Deploy Rails on Heroku

Objectives

  • Deploy a Rails app to a production server using Heroku

Deploying a Rails app (like all things in Rails) is simple and magical.

Postgres

Heroku uses Postgres, so you should too. Or if you don't you should set it to be the DB for use in production.

Anywhere in Gemfile

gem 'pg', group: :production
bundle install --without production

Prepare for deployment

If you are using Rails 4 then you have to add the 12factor gem to your Gemfile in the production group.

Anywhere in Gemfile

gem 'rails_12factor', group: :production

This gem takes care of producing descriptive logs and serving your assets. Based on the recommended read: The Twelve-Factor App. Note that this class has covered many of these principles.

Bundle

Once this is done you have to run bundle which will automatically update the Gemfile.lock, which must be done before you push to Heroku. Be sure to commit your changes before pushing.

Pushing to Heroku

If you haven't already, download the Heroku toolbelt, which is a commandline tool used to interact with your heroku instance.

Create a heroku app

First you need to create a heroku app (if you haven't already). This can be done in the command line inside your project directory.

heroku create YOUR_APP_NAME_HERE

You can test that this worked by running git remote -v and you should see a new remote for heroku. If not try again (pay attention to any error messages).

Push it... p-p-p-push it real good

Once that is done we are ready to push our site to heroku. First, run git status to make sure you've added and commited all changes then we just push to the newly added heroku remote.

git push heroku master

(this will take a while to complete)

Production Database Setup

You can run any command on heroku by using heroku run followed by the command you want to execute. This will work for any command you'd normally run on your local development environment. This means that we can run rake db:migrate on the server.

migrate the database

heroku run rake db:migrate

You can also run db:reset or db:seed if you need to reset your database.

WARNING Once you've deployed, don't edit with your migration files. You'll end up with different DBs on your local and production servers and it'll be very difficult to debug. Instead, you should be a well behaved developer and add new migrations for any DB changes.

Configure environment variables

If your app depends on any environment variables (if you have a .env file) you'll need to set those values on Heroku.

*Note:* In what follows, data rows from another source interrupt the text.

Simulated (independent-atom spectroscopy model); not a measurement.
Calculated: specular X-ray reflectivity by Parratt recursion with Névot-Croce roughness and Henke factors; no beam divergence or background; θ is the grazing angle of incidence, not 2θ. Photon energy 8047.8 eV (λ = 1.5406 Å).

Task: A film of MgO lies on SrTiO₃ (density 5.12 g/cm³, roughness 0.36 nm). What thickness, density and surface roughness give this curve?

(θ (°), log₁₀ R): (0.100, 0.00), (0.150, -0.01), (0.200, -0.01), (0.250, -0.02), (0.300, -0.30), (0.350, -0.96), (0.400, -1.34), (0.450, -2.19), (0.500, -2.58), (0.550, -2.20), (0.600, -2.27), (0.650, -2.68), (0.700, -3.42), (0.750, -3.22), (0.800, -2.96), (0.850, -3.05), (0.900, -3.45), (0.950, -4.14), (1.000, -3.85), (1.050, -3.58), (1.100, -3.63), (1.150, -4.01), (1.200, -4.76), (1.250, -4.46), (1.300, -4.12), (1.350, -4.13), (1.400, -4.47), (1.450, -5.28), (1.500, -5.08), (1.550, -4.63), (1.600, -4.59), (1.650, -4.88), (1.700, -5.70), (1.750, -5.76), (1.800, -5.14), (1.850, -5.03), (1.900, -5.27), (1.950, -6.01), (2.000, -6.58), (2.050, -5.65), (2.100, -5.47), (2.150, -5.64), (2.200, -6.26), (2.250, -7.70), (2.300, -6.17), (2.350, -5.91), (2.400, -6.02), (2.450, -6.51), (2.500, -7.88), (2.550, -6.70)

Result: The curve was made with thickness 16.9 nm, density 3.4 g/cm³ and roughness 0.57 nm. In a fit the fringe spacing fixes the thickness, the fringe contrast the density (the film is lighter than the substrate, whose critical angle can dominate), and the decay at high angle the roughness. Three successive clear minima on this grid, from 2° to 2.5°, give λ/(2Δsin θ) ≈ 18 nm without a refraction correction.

To see the currently set environment values run

heroku config

To set a value run

heroku config:set TACO_KEY=xxxxxxx

Viewing your site

Once the push finishes you can go to your website. If you run heroku open it will automatically load your web browser at the appropriate URL.

Updating

Once everything is set up all you have to do is run git push heroku master to push new changes to Heroku (always make sure your changes are commited with git status).

Troubleshooting

What if something goes wrong?

From your project directory you can run heroku logs to see the rails console output on heroku or heroku logs --tail to see a live feed.

You can also type herkou run rails c to access the rails console on the production server.